Chapter 16 – Localizing and understanding your customer

[Note: below is Chapter 16 from Great Wall of Numbers]

My own experiences with Western fast-food establishments overseas can be summed up best by the rivalry and fortunes between KFC and McDonald’s in China.  It was November 2008, when I first arrived in Shanghai (and the mainland) I noticed immediately within walking into the KFC near the Holiday Inn in Pudong that the listed menu items were both visibly different and numerically more.  While Americans like to joke that there is a Starbucks at every street corner, the same can almost be said about KFC, especially with train stations in China.  No matter where you travel to, you are bound to see the Colonel.  And during these subsequent travels I noticed that KFC’s food selection varied from place to place: Guangzhou had different tastes than locations in Hefei, which tasted slightly different than those in Shanghai.  Furthermore, while the items offered were typically the same from city to city, relative to US menus there were a number of visibly different choices.  For example, KFC served corn as dessert in fruit cups, egg-yolk –filled-cupcakes operated as appetizers and traditional gravy was hard to find.1

In contrast, I rarely saw McDonald’s at every turn of the street.  In fact, when I first moved to Bengbu, Anhui in 2008, there were three KFC’s and only one McDonald’s.  Why was one more popular than the other?  One rumor was that McDonald’s simply imported the food items from the US and used it as the sole menu choice for Chinese customers unfamiliar with hamburger (remember, pork is the most consumed meat in China, not beef).23 But the real story is much more complex and interesting.

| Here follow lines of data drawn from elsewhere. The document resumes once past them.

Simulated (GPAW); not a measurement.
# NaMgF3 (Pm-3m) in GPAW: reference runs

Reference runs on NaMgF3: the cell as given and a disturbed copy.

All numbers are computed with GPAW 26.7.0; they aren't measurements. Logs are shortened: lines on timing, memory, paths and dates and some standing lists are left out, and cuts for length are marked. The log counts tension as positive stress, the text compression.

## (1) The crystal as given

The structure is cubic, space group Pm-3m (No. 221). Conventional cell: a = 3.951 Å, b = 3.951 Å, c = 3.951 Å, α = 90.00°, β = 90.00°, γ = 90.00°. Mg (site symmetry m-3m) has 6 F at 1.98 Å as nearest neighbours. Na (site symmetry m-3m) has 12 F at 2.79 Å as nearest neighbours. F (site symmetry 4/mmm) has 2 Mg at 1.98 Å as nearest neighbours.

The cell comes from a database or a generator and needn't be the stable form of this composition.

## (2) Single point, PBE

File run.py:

KFC and McDonald’s both opened up stores at around the same time in the 1980s.  Yet today, there are more than twice as many KFC restaurants as McDonald’s.  Harvard Business Review has discussed this case-study in depth,4 pointing out five key reasons for KFCs success:

1)       Corporate managers at KFC’s then-new China division led by Sam Su, “infused a Western brand with Chinese characteristics.”  As cliché as that may sound, managers at KFC China reworked the menu (expanding it more than 75%) so that it offered a mix of traditional foods as well as local tastes and flavors.  Because the parent company (PepsiCo) was relatively hands off, regional managers could continuously introduce, remove and tweak menu’s to better cater to local tastes.  The notable example HBR cites is that of spices: Shanghai customers thought food was too spicy and those in Sichuan felt foods were too bland.  So local managers were given flexibility to cater to the specific regional tastes.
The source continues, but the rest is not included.